A new open-source project, VillageSQL, has been introduced as a tracking fork of MySQL aimed at expanding extensibility and addressing feature gaps increasingly relevant to AI and agent-based workloads.
Announced by founder Dominic Preuss, VillageSQL Server for MySQL is positioned as a drop-in replacement that maintains compatibility with upstream MySQL while adding a structured extension framework. The alpha release is now available for experimentation.
The project’s main goal is to promote “permissionless innovation.” Unlike MySQL, which supports plugins, VillageSQL offers a more comprehensive extension model that allows users to package custom data types, functions, and eventually indexes into units that can be directly installed into the database engine.
Extensions are deployed as external repositories or compiled dynamic libraries. Administrators can install them by placing the extension file into the designated directory and running an INSTALL EXTENSION SQL command. The approach is intended to resemble extension ecosystems in projects such as PostgreSQL, Jenkins, or Grafana, where community members can publish and iterate on new functionality independently of the core release cycle.
The launch takes place amid ongoing discussions about MySQL’s role in modern development. Recently, innovation has primarily centered on PostgreSQL, known for its strong extension framework and community governance. Additionally, AI-driven workloads, particularly retrieval-augmented generation (RAG), have introduced new demands like vector search that standard MySQL distributions do not address.
VillageSQL’s roadmap includes support for vector indexing and optimized vector search. The initial alpha release ships with several example extensions, including support for UUIDs, network address types (IPv6 and MAC), cryptographic functions, complex numbers, and SQL-based AI prompting functions.
The maintainers describe the project as early-stage and intended for preview and feedback rather than production use. A published roadmap outlines plans toward a production-ready release.

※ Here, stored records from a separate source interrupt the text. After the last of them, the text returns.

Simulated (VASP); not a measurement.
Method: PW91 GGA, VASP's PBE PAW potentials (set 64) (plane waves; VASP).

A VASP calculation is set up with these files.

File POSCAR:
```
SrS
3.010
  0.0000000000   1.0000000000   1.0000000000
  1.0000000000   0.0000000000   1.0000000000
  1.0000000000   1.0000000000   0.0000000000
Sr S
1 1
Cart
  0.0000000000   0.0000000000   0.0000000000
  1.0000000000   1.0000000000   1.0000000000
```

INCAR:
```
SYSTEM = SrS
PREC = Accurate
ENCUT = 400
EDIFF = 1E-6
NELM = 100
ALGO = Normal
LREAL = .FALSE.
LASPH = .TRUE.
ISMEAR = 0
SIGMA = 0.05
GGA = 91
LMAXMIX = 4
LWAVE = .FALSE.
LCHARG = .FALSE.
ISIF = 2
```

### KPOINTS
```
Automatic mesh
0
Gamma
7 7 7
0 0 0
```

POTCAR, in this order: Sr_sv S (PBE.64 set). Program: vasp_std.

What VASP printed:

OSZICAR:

The community has started testing it. Database expert Dave Stokes commented:
It is nice to see a new MySQL fork. The code looks solid, the documentation is great, and my curiosity is piqued. This is the type of thing that can win the hearts and minds of the MySQL Community, a group that has had a sour time of things of late.
VillageSQL is released as open source, and contributors are invited to participate through GitHub and community channels. Whether the project gains traction will likely depend on adoption by developers seeking additional extensibility while remaining within the MySQL ecosystem.
The alpha release and documentation are available at villagesql.com.